Another change you might want to make to the output of sp_MSindexspace is to include the full size of the clustered index. As the procedure is written, it returns only the size in kilobytes of the index tree above the data. As I've mentioned before, the clustered index's leaf level is the data itself, so you need to consider whether to include the data pages in the computation of the index size. The data pages will take up storage space in your database anyway, so some DBAs just want to know how much extra space the clustered index needs. The full size of the clustered index tree, including the leaf-level data is easier to compute than the value that sp_MSindexspace returns.
To see how you might make that change to the procedure, you need to know about three columns: reserved, used, and dpages. In "Get Into Index Structures," I discussed the difference between reserving space and using it, including the allocation of extents. If SQL Server allocates a uniform extent of eight pages to a table or index, that extent might not be completely used, but sysindexes counts the full eight pages as reserved space. Only the pages that contain data or index rows will count as used. In addition, any index allocation map (IAM) pages for the table or index count as used pages. For the sysindexes row that contains information about the clustered index, the dpages value represents the number of data pages and the used value is the total number of pages for all indexes, including the data in the clustered index's leaf level.
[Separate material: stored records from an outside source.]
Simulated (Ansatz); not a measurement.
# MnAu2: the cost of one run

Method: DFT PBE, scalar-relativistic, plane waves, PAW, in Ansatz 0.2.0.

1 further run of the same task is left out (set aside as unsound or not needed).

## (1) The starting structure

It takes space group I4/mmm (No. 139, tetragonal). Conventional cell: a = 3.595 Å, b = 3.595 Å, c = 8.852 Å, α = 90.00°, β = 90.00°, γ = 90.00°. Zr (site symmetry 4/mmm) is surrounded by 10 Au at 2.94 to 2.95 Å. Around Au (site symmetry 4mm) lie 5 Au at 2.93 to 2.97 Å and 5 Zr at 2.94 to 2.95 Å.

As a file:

To compute the size of the clustered index tree above the leaf, sp_MSindexspace includes the query that Listing 1 shows. This code takes the value stored in the used column, subtracts the number of actual data pages (dpages), and subtracts the total of all the used pages for the nonclustered indexes. Nonclustered indexes have an indid value of more than 1 but less than 255. If you want to include the clustered index's leaf level, you can remove the dpages column from the second line of Listing 1.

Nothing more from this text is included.